Sculptural Stories: Delightfully Disturbing Miniature Worlds
Thomas Doyle has been fascinated with miniature worlds since a young age, enthralled by museum displays, glass cases and clearly influenced by the loaded symbolism of the classic snow globe. Each scene, frozen in time, captures a highly charged moment – the power of which is enhanced by the god-like perspective given to us as much larger observers looking in.
Three series make up the sets of images seen here, roughly in order and intermixed with the text. In his own words, “The Distillation series deals primarily with childhood and the domestic setting the moments in a persons past that define who they are today. The Reclamations series deals with the idea of romantic love through separation and unity, while the Bearings series centers around a man in red who is always alone, trying to find his way. Though isolation, trepidation, and other themes are found across my body of work, I find a clear distinction between the three series.”

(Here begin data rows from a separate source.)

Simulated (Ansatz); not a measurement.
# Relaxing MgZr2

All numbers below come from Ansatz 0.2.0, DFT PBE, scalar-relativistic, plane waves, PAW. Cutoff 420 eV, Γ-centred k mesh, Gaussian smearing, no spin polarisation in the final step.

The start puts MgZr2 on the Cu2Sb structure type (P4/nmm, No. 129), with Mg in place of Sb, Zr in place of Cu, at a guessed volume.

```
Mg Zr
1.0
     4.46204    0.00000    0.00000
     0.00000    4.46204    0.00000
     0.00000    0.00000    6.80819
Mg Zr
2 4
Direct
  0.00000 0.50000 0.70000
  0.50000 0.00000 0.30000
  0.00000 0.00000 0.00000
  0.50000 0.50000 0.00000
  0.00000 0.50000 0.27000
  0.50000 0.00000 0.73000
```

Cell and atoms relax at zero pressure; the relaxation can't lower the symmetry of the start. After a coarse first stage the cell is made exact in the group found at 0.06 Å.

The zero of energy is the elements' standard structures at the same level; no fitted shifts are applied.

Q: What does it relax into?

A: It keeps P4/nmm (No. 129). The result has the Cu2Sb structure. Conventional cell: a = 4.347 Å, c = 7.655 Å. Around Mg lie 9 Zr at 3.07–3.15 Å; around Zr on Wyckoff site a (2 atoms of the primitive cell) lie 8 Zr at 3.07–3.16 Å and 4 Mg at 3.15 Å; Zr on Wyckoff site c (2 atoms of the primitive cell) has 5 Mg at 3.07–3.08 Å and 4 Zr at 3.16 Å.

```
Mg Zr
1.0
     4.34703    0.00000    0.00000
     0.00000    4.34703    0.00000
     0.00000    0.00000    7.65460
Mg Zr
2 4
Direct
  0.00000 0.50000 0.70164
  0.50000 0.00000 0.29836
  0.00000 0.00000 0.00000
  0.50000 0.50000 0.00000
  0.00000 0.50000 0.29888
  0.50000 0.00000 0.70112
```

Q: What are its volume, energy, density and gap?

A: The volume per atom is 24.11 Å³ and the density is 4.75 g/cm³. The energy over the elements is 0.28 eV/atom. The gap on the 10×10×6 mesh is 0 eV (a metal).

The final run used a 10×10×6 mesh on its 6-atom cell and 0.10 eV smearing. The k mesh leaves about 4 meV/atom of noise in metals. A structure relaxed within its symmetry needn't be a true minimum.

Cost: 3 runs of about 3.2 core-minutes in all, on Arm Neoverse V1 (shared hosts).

There is a way in which his artistically-rendered worlds are realistic, featuring humans and elements of everyday life, but abstract obstacles and surreal challenges face the tiny protagonists in his curiously twisted visual stories. The observer treads a strange line between omnipresent viewer and intimate voyeur – as one leans in for a closer look, the tiny expressions, gestures and physical relationships of the figures observed are somehow enhanced by their small scale.
The art of Thomas Doyle has been interpreted as bizarre, moving and chilling and compared to Edward Gorey – it is also perhaps comparable conceptually to the work of Tim Burton. In his tiny worlds, metaphysical barriers become real ones and, as in one of Burton’s most famous movies, there seems some risk of falling into the miniature situations depicted in his artwork.